Angélica Dass is a Brazilian artist, born into a family “full of colors”, where racial identity was never an issue. Despite this, throughout her childhood she experienced racial stereotyping, being mistaken for a maid many times. She draws from personal experience, making art out of people’s preconceptions of color. Her Humanae project is “a chromatic inventory of human skin tones.”
Dass is taking portraits of thousands of volunteers from around the world. She photographs them against a white background, selects an eleven-pixel square from the subject’s nose, replaces the white background with the color of that square, and finally names each portrait with the corresponding code in the Pantone palette. The outcome, which the artist regards as “work in progress”, is a continuum made of hundreds of skin tones that reminds us both of our uniqueness and our shared humanity. Studying the beautiful images that make up this color mosaic, one is struck by the variety and richness of the human being. If a variable as simple as skin tone throws up hundreds of different shades, how many unique varieties of human beings can we discern by combining all the possible values of all the many variables that make up a person?
Back in the corporate world, this line of thought reveals how simplistic most employee diversity programs are, and what many organizations might be missing as a consequence. There is a growing sensitivity towards workforce diversity, with more and more organizations putting in place programs and protocols to encourage it. Few managers today dare to deny –at least officially- that diversity is a factor that positively influences both the innovativeness and adaptability of organizations; two capacities which, in turn, greatly influence the competitiveness of a company in today’s volatile, uncertain, complex, and ambiguous environment. However, closer scrutiny of these diversity and inclusion programs shows up their limitations, as most of them only take into account a few of the many variables that define mankind’s diversity.

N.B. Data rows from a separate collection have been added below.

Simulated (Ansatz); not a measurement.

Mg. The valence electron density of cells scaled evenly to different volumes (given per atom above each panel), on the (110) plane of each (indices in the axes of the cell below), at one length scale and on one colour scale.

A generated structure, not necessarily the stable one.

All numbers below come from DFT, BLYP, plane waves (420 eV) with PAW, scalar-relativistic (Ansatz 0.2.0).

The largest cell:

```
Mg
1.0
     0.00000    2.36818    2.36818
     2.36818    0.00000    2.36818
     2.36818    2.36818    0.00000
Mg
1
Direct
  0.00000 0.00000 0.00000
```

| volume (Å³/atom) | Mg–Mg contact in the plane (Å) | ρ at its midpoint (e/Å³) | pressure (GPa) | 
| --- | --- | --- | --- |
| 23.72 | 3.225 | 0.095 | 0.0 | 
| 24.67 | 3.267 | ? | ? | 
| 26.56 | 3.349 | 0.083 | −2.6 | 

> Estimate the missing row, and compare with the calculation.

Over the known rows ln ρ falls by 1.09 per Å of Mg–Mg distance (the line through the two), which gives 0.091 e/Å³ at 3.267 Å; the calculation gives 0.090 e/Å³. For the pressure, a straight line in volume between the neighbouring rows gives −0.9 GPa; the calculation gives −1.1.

Many companies painstakingly hire a similar number of men and women, and make sure ethnics minorities are adequately represented. But closer analysis reveals that the cultural, educational, and professional backgrounds of those individuals (and more profoundly, their beliefs and motivations at work) are not so diverse. A homogeneity that becomes more evident, and much more disturbing, when we focus on the higher ranks of those organizations. What credibility can their diversity, equality, and inclusions have if the leaders look and act as clones? Let’s consider cultural diversity. Many business leaders proclaim they want a variety of cultures to be represented inside their organizations. Undoubtedly, this makes a lot of sense in a world where increased cross-border investments, international trade, technological connectivity, remote work, and migrations have heightened interactions between people of different cultures. When cultures mix and collide like this, societies –and markets- become more complex, and cultural differences are less obvious than before.
But in practice things are different: only a small number of multinationals are managed by executive of a nationality different from their organization’s country of origin. Many corporations behave as if cultural differences were no longer relevant, as if the same patterns of conduct and communication can work anywhere. And, in general, organizations place very little importance on cross-cultural competence when they assess their candidates.
Generational differences are another blind-spot for corporate diversity and inclusion programs.
A lack of diversity is a serious limitation when a company’s competitiveness is no longer just a matter of securing the control of valuable, rare, inimitable and non-substitutable resources.
What matters to organizations now is being able to renew capabilities, adapting, integrating, and reconfiguring internal and external organizational skills, resources, and functional competences to match the requirements of a volatile, uncertain world. The challenge is to overcome simplistic solutions and learn how to optimize the mix of different personal profiles present in the workforce.